Question

Generally transition elements form coloured salts due to the presence of unpaired electrons. Which of the following compounds will be coloured in solid state?
A. $A{g_2}S{O_4}$
B. $Cu{F_2}$
C. $Zn{F_2}$
D. $C{u_2}C{l_2}$

Answer 1

Hint: In $A{g_2}S{O_4}$, silver is present as $A{g^ + }$, in $Cu{F_2}$, copper is present as $C{u^{2 + }}$, in $Zn{F_2}$, zinc is present as $Z{n^{2 + }}$, in $C{u_2}C{l_2}$, the copper is present as $C{u^{ + 1}}$. As they are metal cations, the electrons are removed from their actual configuration to form ions.

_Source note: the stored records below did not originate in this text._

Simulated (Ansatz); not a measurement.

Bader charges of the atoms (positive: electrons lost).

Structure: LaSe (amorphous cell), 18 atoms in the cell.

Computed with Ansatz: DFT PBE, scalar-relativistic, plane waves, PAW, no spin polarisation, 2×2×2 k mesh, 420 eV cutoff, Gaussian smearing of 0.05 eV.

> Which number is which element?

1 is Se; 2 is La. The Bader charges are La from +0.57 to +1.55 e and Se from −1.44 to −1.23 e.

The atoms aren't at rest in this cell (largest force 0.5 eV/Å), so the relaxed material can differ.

Complete step by step answer:
In the complex $A{g_2}S{O_4}$, the metal cation is silver which is present as $A{g^ + }$ and anion is$SO_4^{2 - }$. The atomic number of silver is 47. The electronic configuration of silver is $[Kr]4{d^{10}}5{s^1}$. From Ag atom one electron is removed to form $A{g^ + }$, the resulting electronic configuration will be $[Kr]4{d^{10}}5{s^0}$. The $A{g^ + }$, have completely filled the d-orbital therefore it will not form a colored complex.
In the complex $Cu{F_2}$, the metal cation is copper which is present as $C{u^{2 + }}$ and anion is${F^ - }$. The atomic number of copper is 29. The electronic configuration of copper is $[Ar]3{d^{10}}4{s^1}$. From Cu atom two electrons are removed to form $C{u^{2 + }}$, the resulting electronic configuration will be $[Ar]3{d^9}$. The $C{u^{2 + }}$, have incomplete d-orbital therefore it will form a colored complex.
In the complex $Zn{F_2}$, the metal cation is zinc which is present as $Z{n^{2 + }}$ and anion is${F^ - }$. The atomic number of copper is 30. The electronic configuration of zinc is $[Ar]3{d^{10}}4{s^2}$. From the Zn atom two electrons are removed to form $Z{n^{2 + }}$, the resulting electronic configuration will be $[Ar]3{d^{10}}$. The $Z{n^{2 + }}$, have completely filled the d-orbital therefore it will not form a colored complex.
In the complex $C{u_2}C{l_2}$, the metal cation is copper which is present as $C{u^{ + 1}}$ and anion is$C{l^ - }$. The atomic number of copper is 29. The electronic configuration of copper is $[Ar]3{d^{10}}4{s^1}$. From Cu atom one electron is removed to form $C{u^{ + 1}}$, the resulting electronic configuration will be $[Ar]3{d^{10}}$. The $C{u^{ + 1}}$, have completely filled d-orbital therefore it will not form a colored complex.
Thus, the compound which is coloured at solid state is $Cu{F_2}$.
So, the correct answer is “Option B ”.

Note: The transition metal elements form coloured salt due to the presence of unpaired electrons as they show d-d transition. In d-d transition, the electrons present in the d- orbital of lower energy of the metal get excited by absorbing photons to the higher energy of d-orbital.